6 years old - exchanged a 50$ handmade bullet keychain (souvenir from Norfolk visit) for a dirt cheap, dulled to oblivion folding knife. Wanted to have a knife more than a great keychain I could still be holding onto. Lost the folding after awhile - by then considered an existential failure.
What happened in between wouldn't be important for this specific journey...
36 years old - separated for 4 years, out of a bloodsucking relationship, paying childcare, and bordering depression. Needed a break - not the pills. Went to live with my father who had recently got separated - and was getting old. He needed not to be alone too. Got to cook almost every night. I think interest in knife came before true interest in better cooking. The everyday motion with cheap knife after cheap knife, and inflicted self-cuts thereof, got me to look at proper knife skills. Which quickly led me to shopping my first good knives - AND to start paying more care for culinary skills.
Got carried on with hype and cheap prices and bought a Global G2. First encounter with KKF happened too, and for the first time my researches did not put the Global into the strats of good knives - like not at all... but I was carried on and went to buy anyway...

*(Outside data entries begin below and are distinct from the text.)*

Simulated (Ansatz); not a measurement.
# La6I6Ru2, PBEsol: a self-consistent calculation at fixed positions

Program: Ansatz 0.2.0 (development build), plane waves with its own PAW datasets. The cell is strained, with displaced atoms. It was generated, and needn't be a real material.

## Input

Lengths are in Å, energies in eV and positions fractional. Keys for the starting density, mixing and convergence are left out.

Also ordered a Victorinox Santoku because of a member here claiming Victorinox truly were the good guys of cheap market knives, and apart the Global Chef I had already ordered, a Santoku seemed to be the only other useful knife to me. Got the Global first, unboxed it, used it, hated it (that's over cheap Cuisinart ceramics, or SS, Chefs), thought about it, fraudulently sent it back as unboxed and got an All-Clad 12.5 fry pan instead. Got the Victorinox in the meanwhile from another online source and loved it - absolutely. It was so much later on that I realized that it wasn't such a sharp knife at all - more of a quite thin, properly made, dimpled blade that was inherently so ever slightly advantaged in some cuts - and so ever really better than any Cuisinart knife. On the first encounter, the Victo's "sharpness" and good behavior were a revelation to me. I think I never had truly believed that a knife could truly lead the cut before that moment. Folding knife regressive anxiety, ya know.......
Still needed a Gyuto, went against any type of hype whatsoever to buy the always overlooked-discredited Diplôme line of Zwilling, because I thought a Wa handle was somewhat suspicious (deciding against Miyabi Koh, and discovering in the process that the Diplômes were pretty much the Yo version of Miyabi Koh). Got both the Santoku and Gyuto. Loved both. That was much nearer of sharp than anything before - and those F-grinds had truly amazing edge retention, considering the **** I've put them through in the shittiest conditions - bamboo boards.
A f*** up in shipping made those two knives two months late - it was only in the beginning of 2020 that I got them, and meanwhile the Victo Santoku, and much time spent reading here, had already opened the door in my mind... that of a proper J-Knife. Still I made a last stand in the W department - a Victo 10" Chef. Loved it enough to waste another month not looking back on my choice to avoid handmade knives once again, although it was nowhere near equal to the Diplômes sharpness or pleasures, which kept me on the rim between not attempting anything, and plunging head first into J-knives.
Got a Misono, a Moritaka, a Takayuki, a Mazaki, a Kurosaki since... and I can feel it won't stop there, although I made some kind of a calculated regression just tonight. That is, while looking at 500$ Gyutos because my next purchase is coming soon... stronger than any will left in me to keep this journey on the budget side. This is nothing, I may have spent over 25K in PC stuff while making another 40K come in for various reasons at work, or for personal jobs. What's a 2K already spent on knvies?